Boras defends alleged financial improprieties

Accused the day before of the plying the worst kind of business – buying up clients and their downtrodden families in the Dominican Republic – agent Scott Boras on Tuesday afternoon said the story being told about him is backward.

“This,” he said, “is a goodwill story.”

The Players Association, which spoke briefly with Boras on Tuesday, could see it otherwise, though an official said Tuesday the organization would not be commenting “at this time.” The commissioner’s office, according to an official there, “Will certainly look into it.”

Regardless, Boras said, “We did something we’re proud of. We have a young man who’s playing baseball who otherwise wouldn’t be.”

While in the background one of his sons pounded baseballs in a batting cage, Boras recounted his history with Edward Salcedo, the 19-year-old shortstop from La Vega in the Dominican Republic, a Boras client for the better part of four years and the central figure in a New York Times article that alleges possible financial improprieties by Boras and his employees.

Signed as a Boras client in 2006, Salcedo agreed in 2008 to sign with the Cleveland Indians for $2.9 million, but had that contract voided due to visa issues brought about by suspicions he was older than his claimed 16. Two years later, following various identity checks and bureaucratic entanglements, Salcedo signed with the Atlanta Braves for $1.6 million. In between, Boras said, his agency loaned Salcedo and his family $70,000, which he said was administered for living and legal expenses and within union regulations, and would be repaid by Salcedo with “nominal” interest.

“This poor kid,” Boras said, “his career was on the line.”

The Times article raised the ethical question of whether Boras was exploiting teenaged Dominican prospects, Salcedo among them, and if he had adhered to Players Association rules – loans from agents to clients must be cleared by the union – in those relationships. Major League Baseball and the union fear such loans could be manipulated to retain clients against their will.

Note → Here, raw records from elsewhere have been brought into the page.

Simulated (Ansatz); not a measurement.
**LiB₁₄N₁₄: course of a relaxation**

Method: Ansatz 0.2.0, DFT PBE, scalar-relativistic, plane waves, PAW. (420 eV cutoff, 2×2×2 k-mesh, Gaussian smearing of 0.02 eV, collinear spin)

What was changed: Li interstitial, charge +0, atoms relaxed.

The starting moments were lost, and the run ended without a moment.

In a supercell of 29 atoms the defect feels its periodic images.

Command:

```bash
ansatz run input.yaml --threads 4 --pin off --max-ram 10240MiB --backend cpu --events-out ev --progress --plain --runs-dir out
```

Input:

Boras argued Salcedo was already his client at the time of the loans, which initially he believed the loans would be repaid from the Cleveland bonus, and when that fell through he felt obliged to help the family pay the fees of attorneys sorting through Salcedo’s identity issues. In that manner, he said, he saved Salcedo from the usual Dominican “corruption issues” of Buscones, loan sharks and bonus skimmers.

“I believed him,” Boras said. “I believed in the kid. And we were right.”

To date, Boras said, he has not been repaid the loan – which he said the family requested a year after it hired Boras – and has not collected his usual percentage of the signing bonus.

“We’re here helping somebody revive his career,” Boras said, “and doing so legally and appropriately pursuant to the MLB rules.”